After PG recovery changes membership, call Buffer.update_ep_member() to refresh
EP peer metadata and QPs before relying on the recovered ranks for dispatch and
combine.
Runtime objects#
Python wrapper#
mooncake.mooncake_ep_buffer.Buffer is the user-facing wrapper. It owns:
the process group;
the native EP buffer runtime;
the fallback flag;
Python fallback buffers used when fast path is unavailable.
Buffer.connect() exchanges peer metadata. It first tries the RDMA/IBGDA path,
then exchanges IPC handles for intra-node P2P. If neither fast path is usable, it
falls back to a Python implementation based on PyTorch collectives.
Native buffer#
The native MooncakeEpBuffer owns or references:
rank and world-size metadata;
a GDR workspace buffer;
P2P and RDMA device transports;
a communication stream;
temporary workspace used by dispatch/combine kernels.
If an external Transfer Engine is supplied by a higher layer, EP can reference device transports owned by that engine; otherwise EP creates and owns the transports itself.
Buffer layout#
EP allocates paired send/receive buffers for double-buffered dispatch/combine. Each pair contains:
RDMA send signal buffer;
RDMA receive signal buffer;
RDMA send data buffer;
RDMA receive data buffer.
The workspace size returned by Buffer.get_ep_buffer_size_hint() is derived from
num_max_dispatch_tokens_per_rank, hidden, num_ranks, and num_experts.

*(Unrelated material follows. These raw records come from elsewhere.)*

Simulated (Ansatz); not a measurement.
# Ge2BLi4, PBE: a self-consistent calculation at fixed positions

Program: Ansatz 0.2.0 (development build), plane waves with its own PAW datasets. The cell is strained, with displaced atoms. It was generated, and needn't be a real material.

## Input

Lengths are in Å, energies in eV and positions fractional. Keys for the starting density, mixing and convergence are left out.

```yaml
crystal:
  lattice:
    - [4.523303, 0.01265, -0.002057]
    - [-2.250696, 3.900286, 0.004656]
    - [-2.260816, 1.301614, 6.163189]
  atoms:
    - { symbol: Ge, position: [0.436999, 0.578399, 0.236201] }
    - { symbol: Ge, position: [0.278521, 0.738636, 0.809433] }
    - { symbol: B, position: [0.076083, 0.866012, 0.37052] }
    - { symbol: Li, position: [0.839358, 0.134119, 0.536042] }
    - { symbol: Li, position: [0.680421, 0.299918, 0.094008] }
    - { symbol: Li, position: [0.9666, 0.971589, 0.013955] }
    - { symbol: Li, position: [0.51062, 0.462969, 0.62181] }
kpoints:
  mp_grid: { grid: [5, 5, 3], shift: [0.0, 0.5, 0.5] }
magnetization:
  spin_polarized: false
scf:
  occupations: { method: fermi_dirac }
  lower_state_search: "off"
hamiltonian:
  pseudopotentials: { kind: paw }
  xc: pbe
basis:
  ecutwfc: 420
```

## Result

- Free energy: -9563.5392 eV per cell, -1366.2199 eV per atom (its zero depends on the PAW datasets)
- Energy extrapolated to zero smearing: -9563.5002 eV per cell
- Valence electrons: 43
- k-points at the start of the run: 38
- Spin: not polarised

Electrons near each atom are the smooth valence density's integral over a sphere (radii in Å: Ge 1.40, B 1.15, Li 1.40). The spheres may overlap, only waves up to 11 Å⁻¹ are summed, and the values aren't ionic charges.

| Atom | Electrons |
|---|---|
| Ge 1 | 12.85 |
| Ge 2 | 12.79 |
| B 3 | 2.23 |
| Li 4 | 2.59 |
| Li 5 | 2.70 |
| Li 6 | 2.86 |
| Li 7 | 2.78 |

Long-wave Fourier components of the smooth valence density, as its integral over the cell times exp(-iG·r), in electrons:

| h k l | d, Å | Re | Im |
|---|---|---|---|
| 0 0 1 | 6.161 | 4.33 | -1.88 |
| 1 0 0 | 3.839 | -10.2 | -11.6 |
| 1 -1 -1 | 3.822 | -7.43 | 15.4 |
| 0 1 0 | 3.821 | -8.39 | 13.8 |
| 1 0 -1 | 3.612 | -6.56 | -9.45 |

Size this for peak dispatch demand, not the average request.
Fast paths and fallback#
Mooncake EP has three broad execution modes:
Mode |
Purpose |
Notes |
|---|---|---|
IBGDA / RDMA fast path |
Inter-node GPU memory movement. |
Requires RDMA-capable environment and successful metadata/QP setup. |
P2P / IPC fast path |
Intra-node peer access such as NVLink. |
Requires peer accessibility and IPC handle exchange. |
Python fallback |
Functional fallback for unsupported environments. |
Slower; useful for correctness and limited testing. |
The runtime reports whether IBGDA is disabled and whether the fast path is usable through native helper methods surfaced in Python. The Python wrapper updates its fallback flag after metadata exchange.
Metadata exchange#
During Buffer.connect(), ranks exchange:
RDMA memory-region address and key;
local QP numbers;
LID and GID information;
subnet prefix and interface ID;
CUDA IPC handles for local peer access;
current active-rank mask from the backend.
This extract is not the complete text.